ELECTROMAGNETIC COUPLING WITH A SLIDER LAYER

Abstract

An exemplary electromagnetic coupling device includes an electromagnet and a vane member that is selectively magnetically coupled with the electromagnet. A non-magnetic slider layer is supported on one of the electromagnet or the vane member such that the slider layer is between the electromagnet and the vane member. The slider layer maintains a spacing between the electromagnet and the vane member. In a disclosed example, the electromagnetic coupling device is used for coupling an elevator car door to a hoistway door for moving the doors in unison between open and closed positions.

Description

BACKGROUND

Elevators typically include a car that moves vertically through a hoistway between different levels of a building. At each level or landing, a set of hoistway doors are arranged to close off the hoistway when the elevator car is not at that landing. The hoistway doors open with doors on the car to allow access to or from the elevator car when it is at the landing. It is necessary to have the hoistway doors coupled appropriately with the car doors to open or close them.

Conventional arrangements include a door interlock that typically integrates several functions into a single device. The interlocks lock the hoistway doors, sense that the hoistway doors are locked and couple the hoistway doors to the car doors for opening purposes. While such integration of multiple functions provides lower material costs, there are significant design challenges presented by conventional arrangements. For example, the locking and sensing functions must be precise to satisfy codes. The coupling function, on the other hand, requires a significant amount of tolerance to accommodate variations in the position of the car doors relative to the hoistway doors. While these functions are typically integrated into a single device, their design implications are usually competing with each other.

Conventional door couplers include a vane on the car door and a pair of rollers on a hoistway door. The vane must be received between the rollers so that the hoistway door moves with the car door in two opposing directions (i.e., opening and closing). Common problems associated with such conventional arrangements is that the alignment between the car door vane and the hoistway door rollers must be precisely controlled. This introduces labor and expense during the installation process. Further, any future misalignment results in maintenance requests or call backs.

It is believed that elevator door system components account for approximately 50% of elevator maintenance requests and 30% of callbacks. Almost half of the callbacks due to a door system malfunction are related to one of the interlock functions.

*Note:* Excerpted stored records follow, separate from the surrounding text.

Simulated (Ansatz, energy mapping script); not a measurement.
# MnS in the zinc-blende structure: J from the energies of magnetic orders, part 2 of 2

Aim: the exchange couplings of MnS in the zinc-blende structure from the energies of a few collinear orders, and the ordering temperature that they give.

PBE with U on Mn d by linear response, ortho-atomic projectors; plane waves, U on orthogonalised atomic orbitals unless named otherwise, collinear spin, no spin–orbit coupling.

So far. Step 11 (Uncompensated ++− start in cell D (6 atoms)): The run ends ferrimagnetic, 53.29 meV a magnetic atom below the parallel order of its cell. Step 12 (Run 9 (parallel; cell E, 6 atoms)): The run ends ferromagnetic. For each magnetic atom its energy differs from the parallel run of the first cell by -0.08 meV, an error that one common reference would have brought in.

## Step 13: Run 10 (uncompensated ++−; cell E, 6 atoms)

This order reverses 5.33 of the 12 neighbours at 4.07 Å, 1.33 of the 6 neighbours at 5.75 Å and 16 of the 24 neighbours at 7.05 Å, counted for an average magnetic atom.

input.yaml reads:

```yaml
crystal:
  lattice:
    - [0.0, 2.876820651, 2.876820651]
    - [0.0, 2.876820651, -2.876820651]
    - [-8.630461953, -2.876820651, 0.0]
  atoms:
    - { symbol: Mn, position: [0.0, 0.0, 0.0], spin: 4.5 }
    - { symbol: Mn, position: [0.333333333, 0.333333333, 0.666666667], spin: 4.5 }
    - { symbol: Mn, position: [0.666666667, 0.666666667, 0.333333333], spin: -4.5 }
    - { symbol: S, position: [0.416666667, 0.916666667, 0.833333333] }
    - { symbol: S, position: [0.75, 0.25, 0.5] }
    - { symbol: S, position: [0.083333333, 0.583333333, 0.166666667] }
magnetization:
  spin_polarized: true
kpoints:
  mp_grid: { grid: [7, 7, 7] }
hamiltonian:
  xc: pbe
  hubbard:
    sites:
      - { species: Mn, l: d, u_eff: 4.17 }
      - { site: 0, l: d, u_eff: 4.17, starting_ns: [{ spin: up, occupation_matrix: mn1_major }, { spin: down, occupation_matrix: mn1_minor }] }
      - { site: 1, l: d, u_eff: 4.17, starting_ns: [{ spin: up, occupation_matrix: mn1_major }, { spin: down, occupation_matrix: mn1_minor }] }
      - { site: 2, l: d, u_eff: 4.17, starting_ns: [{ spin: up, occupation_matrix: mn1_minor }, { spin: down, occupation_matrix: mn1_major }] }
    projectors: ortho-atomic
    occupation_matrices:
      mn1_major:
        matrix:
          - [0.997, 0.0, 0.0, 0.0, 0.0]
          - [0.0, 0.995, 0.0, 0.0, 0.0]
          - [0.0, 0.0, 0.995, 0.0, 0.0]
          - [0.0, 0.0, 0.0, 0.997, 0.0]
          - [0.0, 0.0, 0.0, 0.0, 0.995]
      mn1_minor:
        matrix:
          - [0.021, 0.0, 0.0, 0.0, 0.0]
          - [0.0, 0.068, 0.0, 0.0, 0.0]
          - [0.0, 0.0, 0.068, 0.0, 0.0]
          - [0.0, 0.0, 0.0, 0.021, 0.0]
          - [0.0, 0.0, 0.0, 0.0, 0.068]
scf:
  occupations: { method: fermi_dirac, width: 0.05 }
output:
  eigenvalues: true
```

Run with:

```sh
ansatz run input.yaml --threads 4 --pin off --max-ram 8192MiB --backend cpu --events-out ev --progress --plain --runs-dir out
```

There is a need in the industry for an improved arrangement that provides a reliable coupling between the car doors and hoistway doors, yet avoids the complexities of conventional arrangements and provides a more reliable arrangement that has reduced need for maintenance. One proposal has been to replace mechanical components with electromagnetic components. Examples are shown in U.S. Pat. Nos. 6,070,700; 5,174,417 and 1,344,430.

Implementing electromagnetic elevator door coupler devices is not without challenges. For example, residual current within an electromagnet's coil after the electromagnet has been turned off can tend to keep an electromagnet and a coupled component such as a vane coupled together although separation is desired. There is also a competing concern between maintaining a sufficiently adequate coupling force while still allowing some relative vertical movement between magnetically coupled components to accommodate changes in elevator car position during loading or unloading at a landing, for example. It is also necessary to attempt to prevent an accumulation of ferrous debris on an active surface of an electromagnet.

SUMMARY

An exemplary electromagnetic coupling device includes an electromagnet and a vane member that is selectively magnetically coupled with the electromagnet. A non-magnetic sliding layer is supported on one of the electromagnet or the vane member. The sliding layer is between the electromagnet and the vane member for maintaining a spacing between the electromagnet and the vane member.

The various features and advantages of the disclosed examples will become apparent to those skilled in the art from the following detailed description. The drawings that accompany the detailed description can be briefly described as follows.

BRIEF DESCRIPTION OF THE DRAWINGS

FIG. 1 schematically illustrates selected portions of an elevator system.

FIG. 2 schematically illustrates operation of an example coupler device.

FIG. 3 is a cross-sectional illustration showing selected portions of an example electromagnetic coupling device.

FIG. 4 is a cross-sectional illustration showing selected portions of another example electromagnetic coupling device.

FIG. 5 is a perspective illustration of one example sliding layer.

FIG. 6 is a perspective illustration of another example sliding layer.

FIG. 7 is a perspective illustration of another example sliding layer.

FIG. 8 schematically illustrates the example sliding layer of FIG. 7 mounted on an electromagnet.

FIG. 9 is a perspective illustration of selected portions of another example sliding layer.

FIG. 10 schematically illustrates the example of FIG. 9 mounted on an electromagnet.

DETAILED DESCRIPTION

FIG. 1 schematically shows an elevator door assembly 20 that includes a unique door coupler. An elevator car 22 has car doors 24 that are supported for movement with the car through a hoistway, for example. The car doors 24 become aligned with hoistway doors 26 at a landing, for example, when the car 22 reaches an appropriate vertical position.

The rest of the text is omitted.